Much like the firearm safety rules, if you follow these simple steps, you can protect yourself from dirtbag scammers. Thankfully there are other groups standing in the watchtower, shutting down or identifying the problems as they appear.
Many watch dog organizations have highlighted some non-profits to do your research on before donating to. Use your best judgment and look and the numbers, and decide for yourself. Some of those
Wounded Warrior Project
While the course has been adjusted after the firing of the CEO and COO, Wounded Warrior Project was caught spending millions on lavish parties, private jets, hotels, and C-Suite employee perks. At one point, over 80% of funds from the WWP were being mishandled to benefit the people in the scam. Thanks to a reorganization meant to regain the public trust, the Better Business Bureau Wise Giving Alliance currently gives the organization an 89% approval rating.

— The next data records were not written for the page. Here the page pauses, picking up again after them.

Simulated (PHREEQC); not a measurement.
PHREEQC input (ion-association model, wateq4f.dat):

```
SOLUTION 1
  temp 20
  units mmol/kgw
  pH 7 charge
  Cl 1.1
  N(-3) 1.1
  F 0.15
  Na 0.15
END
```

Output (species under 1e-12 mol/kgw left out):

National Veteran Service Fund
On the list of the top 50 scam organizations, this veteran based nonprofit was accused of 65,000 instances of fraud, over 50,000 of which involved identity theft. Representatives of NVSF claim that this is an unfounded accusation but have opted for an as yet unfinished settlement. Any nonprofit group with a vague name should immediately garner suspicion, so always research before sending your money or data.
VietNow National Headquarters
A national veteran’s organization that claimed to help veterans, the organization's mission was to help veterans support other veterans, increase community awareness of the difficulties faced by veterans and their families, and increase national awareness of the POW/MIA status.
VNNH is currently being dissolved on a national level, to settle a lawsuit brought by several states against them for abusing their nonprofit status, spending the majority of funds meant for veterans on paid professional fundraisers and ‘administrative’ costs.
Always remember that no matter how clever they try to be, a healthy dose of skepticism and research will go a long way towards outing bad actors. When found, report them to the community as soon as possible. The old saying says there’s no disinfectant like sunlight, and scum cannot last long once we know where it lies.